J.R. said:
"must not" was exaggerated on purpose, because using many var statements
is an antipattern in JavaScript.
In your humble opinion (which may not even be your opinion but that of the
author of some botched book you read instead, and now you think you know the
language and its "best practices").
The advantages of using the Single var Pattern at the top of your
functions are:
You are confusing two concepts here.
- there's a single place to look for all the local variables needed by
the function;
The comma operator does not help with this.
- prevention of logical errors when a variable is used before it’s
defined;
The comma operator does not help with this.

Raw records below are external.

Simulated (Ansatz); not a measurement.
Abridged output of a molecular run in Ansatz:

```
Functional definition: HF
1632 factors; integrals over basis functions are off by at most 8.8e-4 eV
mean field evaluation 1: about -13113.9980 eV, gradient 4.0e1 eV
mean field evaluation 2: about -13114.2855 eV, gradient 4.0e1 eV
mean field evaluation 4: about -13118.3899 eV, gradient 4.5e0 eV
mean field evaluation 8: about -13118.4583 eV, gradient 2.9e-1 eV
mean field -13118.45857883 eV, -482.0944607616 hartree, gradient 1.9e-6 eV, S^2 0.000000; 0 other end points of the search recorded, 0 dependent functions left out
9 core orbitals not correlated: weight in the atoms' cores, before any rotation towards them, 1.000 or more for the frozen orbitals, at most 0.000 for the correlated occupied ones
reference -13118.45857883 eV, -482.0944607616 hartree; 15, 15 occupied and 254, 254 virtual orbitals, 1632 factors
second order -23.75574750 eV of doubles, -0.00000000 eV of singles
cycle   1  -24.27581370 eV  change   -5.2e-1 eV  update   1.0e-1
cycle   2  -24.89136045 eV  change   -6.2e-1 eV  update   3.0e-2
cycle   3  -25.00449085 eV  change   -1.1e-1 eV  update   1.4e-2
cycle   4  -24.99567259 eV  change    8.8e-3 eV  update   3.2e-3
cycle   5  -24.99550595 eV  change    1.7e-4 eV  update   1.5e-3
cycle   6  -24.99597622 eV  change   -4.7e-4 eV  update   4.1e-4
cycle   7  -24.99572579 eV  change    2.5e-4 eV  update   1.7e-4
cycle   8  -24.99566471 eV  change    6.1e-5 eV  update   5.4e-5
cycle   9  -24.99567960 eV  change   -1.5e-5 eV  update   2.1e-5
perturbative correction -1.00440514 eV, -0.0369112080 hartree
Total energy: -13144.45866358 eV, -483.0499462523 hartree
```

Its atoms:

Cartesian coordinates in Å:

- Helps you remember to declare variables and therefore minimize
globals;
The comma …
- only one var statement means less code to type and a reduction
in the file size.
Sometimes. Because for readable code, you will have to indent the second,
third aso. line. In particular, with the style you used above, you do not
save or add *any* byte. If this is not obvious to you, look more carefully:
var.el.=....,.........
....h =....,..........
....w.=....,..........
....i,.j,.len,....,.z;
vs.
var.el.=....;.........
var.h.=....;..........
var.w.=....;..........
var.i,.j,.len,....,.z;
At any rate, the potential savings are so very small compared to what
trimming comments, minimization and gzipping can achieve that this is not a
convincing argument. Taking my current local object.js as an example:
awk '
BEGIN {
total = 0;
var_lines = 0;
print;
}
/^[[:space:]]*var/ {
total += length();
var_lines++;
}
END {
print "LOCs: " NR;
print "var LOCs: " var_lines;
print "avg(length(var LOCs)): " total/var_lines " bytes";
savings = 2 * var_lines;
print "Potential savings (best case): " savings " bytes (2 * " var_lines
")";
"wc -c " FILENAME | getline wc_out;
split(wc_out, data);
filesize = data[1];
print "File size: " filesize " bytes";
print "Potential savings (best case): " savings/filesize * 100 " %";
}' \
object.js
LOCs: 2009
var LOCs: 66
avg(length(var LOCs)): 27.8788 bytes
Potential savings (best case): 132 bytes (2 * 66)
File size: 55694 bytes
Potential savings (best case): 0.237009 %
----
2 bytes per `var' line because changing
var.foo;\n
var.bar;\n
to
var.foo,\n
..bar;\n
saves two characters on the second, third etc. line per variable
declaration. However, it should be noted that the more readable form is
var\n
..foo,\n
..bar;\n
which saves *nothing* with \n = <LF> but *adds* one byte with \n = <CR><LF>
as it means removing a space [−1] and adding a newline [+1|+2] on the first
line, adding two spaces [+2] on the second line, and removing "var" (3 bytes
[−3]) and adding a space [+1] on the third line).
With tab indentation, it is a change of
var.foo;\n
var.bar;\n
to
var\n
<HT>foo,\n
<HT>bar;\n
which means removing one space [−1] and adding one newline [+1|+2] on the
first line, adding one <HT> [+1] on the second line and saving 3 bytes [−3]
on the second line (a total of only 1 or two 2 saved bytes). (However, tab
indentation may require additional adjustments at the reader's, and is
therefore also not recommended for posting to Usenet.)
There are patterns in any programming language usually adopted by
programmers as "best coding practices". And it happens to other fields
of study too. See <
http://en.wikipedia.org/wiki/Best_Coding_Practices>
If you get a bunch of authors (books, blogs, etc.) that state the same
"best practices" in any programming language, then you can bet who is
wrong or right...
No, it doesn't, although I know you're a very experienced and smart
programmer. However, if you published some evidence such as performance
tests, etc., then you could state that some practice should be either
considered a good one or avoided altogether.